Scott and Seth Avett, the brothers who are the lead singers, song writers for the band are almost too good to be true. They are as close as brothers can be, best friends, neighbors, live down the road from their parents, devoted to their band, their families, their craft and keeping the sounds of North Carolina alive in their original songs, and stupid cute.
May It Last begins with the band’s first appearance at Madison Square Garden capturing the enormity of their accomplishments and thrusts us into the quotidian aspects of their lives. Scott really gathers chicken eggs from the coop he built and cooks breakfast. It’s like he happens to be a dad, a husband, a son, and a brother, a work-a-holic but a grounded in reality singer, song-writer and band leader. Seth, the younger of the two is just as much his own person and is all in to being part of the family business while creating his own family as well. The brothers split wood with their dad, work with their hands, clean the chicken coop, cook, drive unpretentious vehicles and live in what appears to be modest homes compared to their fan base.
Courtesy of Oscilloscope Laboratories.
You get the idea that The Avett Brothers define what it means to be present. The rawness of their music is sometimes almost too painful or intimate to watch. It makes me have some understanding of why some artists find reality too burdensome to tolerate and their lives ending prematurely—I’m thinking of Janis Joplin and Jim Morrison. These guys take the pain and make it strength and I think that’s what Judd Apatow finds even more intriguing than the music itself. Spin Magazine had a quip about the lovely four-hour Grateful Dead Doc, Long Strange Trip, “There’s a pretty good chance that anyone who manages to get through it is already a convert.” I had never listened to The Avett Brothers before watching Apatow’s film. I’ve now downloaded more than thirty of their songs on Spotify. Kool–Aid anyone?
What’s both included and omitted make the film stronger. Apatow and Bonfiglio do a lovely job of eliminating show–business puffery. There are no parties, no crazy hotel rooms, no drugs, no smoking of any sort—maybe a couple of instances of alcohol in the background. These guys are squeaky clean without being square. Since the beginning, they have added on to the band a brilliant basest and lovely individual in his own right, Bob Crawford, as well as Joe Kwon, a dynamic cellist and cook, Paul DeFiglia—a talented keyboardist and backup basest and Tania Elizabeth who plays the fiddle like a concert violinist and of course, Mike Marsh on drums. Throughout their tenure, they’ve experienced heartbreaking personal issues yet what comes through in their music is what you see in the dynamics of the band. It’s harmony without schmaltz, it’s gritty but polished, it’s practiced but not perfect.

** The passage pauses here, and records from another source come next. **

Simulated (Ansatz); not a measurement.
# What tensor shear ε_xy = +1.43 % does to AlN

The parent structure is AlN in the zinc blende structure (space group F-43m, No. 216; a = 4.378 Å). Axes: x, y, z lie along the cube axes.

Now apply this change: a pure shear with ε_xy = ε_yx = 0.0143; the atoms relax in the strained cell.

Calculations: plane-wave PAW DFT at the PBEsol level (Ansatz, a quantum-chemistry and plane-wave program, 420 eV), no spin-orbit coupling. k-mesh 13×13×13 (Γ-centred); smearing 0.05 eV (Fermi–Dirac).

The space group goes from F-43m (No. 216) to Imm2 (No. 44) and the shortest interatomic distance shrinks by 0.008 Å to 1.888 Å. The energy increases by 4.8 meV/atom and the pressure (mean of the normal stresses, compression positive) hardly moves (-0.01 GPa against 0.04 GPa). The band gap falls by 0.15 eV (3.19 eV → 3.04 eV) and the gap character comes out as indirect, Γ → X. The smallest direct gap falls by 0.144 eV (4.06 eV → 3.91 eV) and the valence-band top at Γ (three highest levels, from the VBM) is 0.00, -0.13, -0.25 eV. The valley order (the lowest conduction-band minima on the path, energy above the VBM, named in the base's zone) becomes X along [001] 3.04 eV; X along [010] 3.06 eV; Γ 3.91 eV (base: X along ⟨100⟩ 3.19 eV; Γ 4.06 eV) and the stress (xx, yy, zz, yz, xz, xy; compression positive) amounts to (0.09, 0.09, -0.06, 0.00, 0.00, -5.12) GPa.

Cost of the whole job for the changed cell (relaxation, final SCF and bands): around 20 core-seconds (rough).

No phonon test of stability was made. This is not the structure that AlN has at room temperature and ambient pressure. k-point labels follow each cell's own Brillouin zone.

Courtesy of Oscilloscope Laboratories.
Rick Rubin is legendary producer of artists such as Run DMC, Slayer, Tom Petty, Johnny Cash and help catapult their career without taking it over. He’s a wizened, not-quite former hippie who believes he has been afforded the opportunity to work with the band rather than the band has been lucky enough to be signed by him. There’s a charming scene towards the end of the film where then entire family is visiting Rubin’s Malibu home and recording studio to get publicity shots of the band with their number one record. Scott and Seth’s parents Jim and Susie, clearly pleased with their son’s success are just as concerned that their fame doesn’t go to their heads. The title, May It Last: A Portrait of The Avett Brothers is a plea, a command, a question or maybe a blueprint for humanity in 2017.